Fears for Pakistan as blasts kill 115
A string of bombings in Pakistan including a twin suicide attack on a snooker hall used by Shiite Muslims has left 115 people dead, in one of the nation's deadliest days in years.
At least 82 people were killed and 121 wounded Thursday when two suicide bombers blew themselves up at the crowded snooker club in an area of the southwestern city of Quetta dominated by the Shiite community, a police officer said.
Extremist militant group Lashkar-e-Jhangvi claimed responsibility for what was the worst single attack ever on the minority community, which accounts for around 20 percent of Pakistan's 180 million-strong population.
It was also the deadliest attack in Pakistan since twin suicide bombers killed 98 people outside a police training centre in the northwestern town of Shabqadar on May 13, 2011 -- shortly after US troops killed Osama bin Laden.
Earlier Thursday, a bomb detonated under a security forces' vehicle in a crowded part of Quetta, killing 11 people and wounding dozens more.
And in a third incident, a bomb exploded at a religious gathering in the northwestern Swat valley, killing 22 people and wounding more than 80, in the deadliest incident in the district since the army in 2009 fought off a two-year Taliban insurgency.
At the snooker club the first suicide bomber struck inside the building, then 10 minutes later an attacker in a car outside blew himself up as police, media workers and rescue teams rushed to the site, said officer Mir Zubair Mehmood.
Akbar Hussain Durrani, the home secretary in the provincial government of Baluchistan, told AFP that the death toll had risen to 82 with more than 120 wounded.
Nine police personnel, three local journalists and several rescue workers were among those killed, officials said.
The snooker club was frequented mostly by Shiites, police said.
Lashkar-e-Jhangvi claimed responsibility in telephone calls to local journalists. The group has links to Al-Qaeda and the Taliban, and was among several involved in the kidnap and beheading of reporter Daniel Pearl in January 2002.

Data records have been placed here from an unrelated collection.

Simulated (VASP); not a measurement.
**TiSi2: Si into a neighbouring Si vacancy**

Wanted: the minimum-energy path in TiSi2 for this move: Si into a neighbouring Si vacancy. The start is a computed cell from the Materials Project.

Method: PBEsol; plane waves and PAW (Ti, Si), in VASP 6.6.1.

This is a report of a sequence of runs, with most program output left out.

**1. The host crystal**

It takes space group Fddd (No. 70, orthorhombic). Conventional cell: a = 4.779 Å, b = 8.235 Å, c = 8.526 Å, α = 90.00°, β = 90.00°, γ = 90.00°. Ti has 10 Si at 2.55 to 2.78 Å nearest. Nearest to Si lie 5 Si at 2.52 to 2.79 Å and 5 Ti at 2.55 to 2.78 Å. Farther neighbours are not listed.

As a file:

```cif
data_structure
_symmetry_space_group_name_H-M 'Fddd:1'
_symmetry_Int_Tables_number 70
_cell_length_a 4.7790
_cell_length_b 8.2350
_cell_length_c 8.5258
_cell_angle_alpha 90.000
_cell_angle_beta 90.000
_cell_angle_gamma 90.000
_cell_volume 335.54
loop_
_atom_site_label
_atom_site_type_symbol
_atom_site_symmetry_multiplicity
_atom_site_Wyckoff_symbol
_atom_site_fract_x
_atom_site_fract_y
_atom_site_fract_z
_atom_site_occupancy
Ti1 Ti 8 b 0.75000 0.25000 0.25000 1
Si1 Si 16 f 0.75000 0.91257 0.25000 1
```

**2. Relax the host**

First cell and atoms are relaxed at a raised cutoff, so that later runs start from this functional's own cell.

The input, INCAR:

The US-based Human Rights Watch called the government's failure to protect the Shiite community, which accounts for some 20 percent of the population, "reprehensible and amounts to complicity in the barbaric slaughter of Pakistani citizens". It said 2012 was the deadliest year on record for Shiites in Pakistan.
The bombings damaged several shops and nearby buildings. At least four local ambulance service vehicles were destroyed and people were seen wailing beside bodies lying on the ground, an AFP photographer said.
Quetta has long been a flashpoint for attacks against Shiites, in particular those from the ethnic Hazara minority, as well as suffering from attacks linked to a separatist insurgency and Islamist militancy.
The blast in the northwestern Swat valley took place at a weekly meeting of the local Tableeghi Jamaat (preachers' party) at its centre on the outskirts of Mingora, the main town in the district, regional police chief Akhtar Hayat said.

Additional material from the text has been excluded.